Did you ever get on the elevated train at Indiana Avenue about 5:30 o'clock in the afternoon, and meet the "gang" from the Stock Yards? It would make you ashamed to see men and women getting on the cars with greasy overalls on and dirty dresses in this enlightened age. There is really no excuse for such a condition to exist. There is plenty of soap and water in the Stock Yards and you have better clothes in your homes. Why not take a suit to the yards and wash up and change your clothing, before attempting to mingle with men and women, many of them being dressed for theaters and club parties, etc.? Don't you know that you are forcing on us here in Chicago a condition similar to the one down South?
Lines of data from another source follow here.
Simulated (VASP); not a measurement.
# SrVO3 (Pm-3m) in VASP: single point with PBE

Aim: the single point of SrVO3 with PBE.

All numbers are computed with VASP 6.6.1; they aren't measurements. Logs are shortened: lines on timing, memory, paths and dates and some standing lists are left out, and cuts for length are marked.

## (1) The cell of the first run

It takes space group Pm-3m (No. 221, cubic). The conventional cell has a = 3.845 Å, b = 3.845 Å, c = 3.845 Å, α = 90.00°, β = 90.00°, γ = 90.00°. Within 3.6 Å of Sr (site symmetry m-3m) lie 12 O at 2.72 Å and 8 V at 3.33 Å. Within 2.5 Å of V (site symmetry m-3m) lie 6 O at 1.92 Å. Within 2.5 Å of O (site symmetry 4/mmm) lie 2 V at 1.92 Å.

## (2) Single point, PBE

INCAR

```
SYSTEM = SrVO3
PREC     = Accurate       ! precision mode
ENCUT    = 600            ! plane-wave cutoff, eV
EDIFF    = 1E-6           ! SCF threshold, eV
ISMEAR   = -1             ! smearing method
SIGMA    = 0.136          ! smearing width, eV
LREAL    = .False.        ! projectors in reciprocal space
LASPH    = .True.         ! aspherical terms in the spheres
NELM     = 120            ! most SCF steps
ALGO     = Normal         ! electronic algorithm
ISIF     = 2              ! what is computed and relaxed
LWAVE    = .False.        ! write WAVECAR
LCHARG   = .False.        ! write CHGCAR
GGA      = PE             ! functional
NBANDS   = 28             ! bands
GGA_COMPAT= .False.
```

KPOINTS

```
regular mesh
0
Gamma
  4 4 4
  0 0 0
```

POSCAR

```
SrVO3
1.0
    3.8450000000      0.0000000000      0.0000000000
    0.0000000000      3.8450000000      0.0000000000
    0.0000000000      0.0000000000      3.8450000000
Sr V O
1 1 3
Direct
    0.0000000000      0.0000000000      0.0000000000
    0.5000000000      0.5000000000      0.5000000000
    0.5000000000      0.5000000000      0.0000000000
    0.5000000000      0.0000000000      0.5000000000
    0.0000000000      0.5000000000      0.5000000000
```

In order to find out whether Negroes working in other plants than the Stock Yards do work which leaves the worker soiled and smelling, superintendents or foremen were questioned. It was learned that much other work done by Negro laborers leaves oil, grease, and acid stains, that many of the plants have no baths or adequate facilities for washing, and that sometimes where there are such facilities they are not kept in order. Three-fourths of the superintendents and foremen interviewed had the impression that Negroes were more careful about bathing and changing their clothes than whites. They said the difference was probably due either to the fact that the white laborer who was doing the same class of work as the Negro, was an immigrant, or to the fact that the white laborer often lived near the plant where he works, and preferred to wash up at home.

The Negro laborer meets little objection when he is riding with white laborers; it is when he comes in contact with whites of a non-laboring class that there is the most likelihood of trouble. Such whites often find white laborers quite as objectionable. A lawyer in Indiana Harbor who was questioned about the transportation contacts in the Calumet industrial district, said:

So far as transportation is concerned, little trouble need be expected. Most of the people here are working people, and they know what to expect when a dirty workman comes and sits down next to them. The fact of it is that if there is any complaint to be made, it would be against the foreigners. In the winter, when the doors are closed, the smell of garlic is almost unbearable.

Another complaint from whites is that Negroes on the street cars are "rough." It is significant, however, that all the incidents related to the Commission in regard to "roughness" occurred on crowded cars. The rush to get on a car before or after working hours is often heavy. The Commission's investigator, describing the loading of cars at an important transfer point near the Stock Yards at the evening rush hour, said:

I observed the loading and transfers at Ashland and Forty-seventh from three to four o'clock in the afternoon. With the possible exception of six to seven in the morning the traffic is heaviest at this time. The transfers from the Ashland to the Forty-seventh Street car are mostly Negroes from the government plants at Thirty-ninth and Robey. About 40 per cent of them are women. Cars going east on Forty-seventh Street leave every five minutes. There is a supervisor on this corner, whose duty it apparently is to supervise the arrival and departure of cars. He pays no attention, however, to the matter of loading. Usually the men meet the car in the middle of the block and climb on while it is moving. By the time the car reaches the corner the seats are all taken and the doorway is congested. The women, like the men, get on as they can. No deference is shown them. Most of those who get on this car are colored, and most of them, colored and white alike, are workmen.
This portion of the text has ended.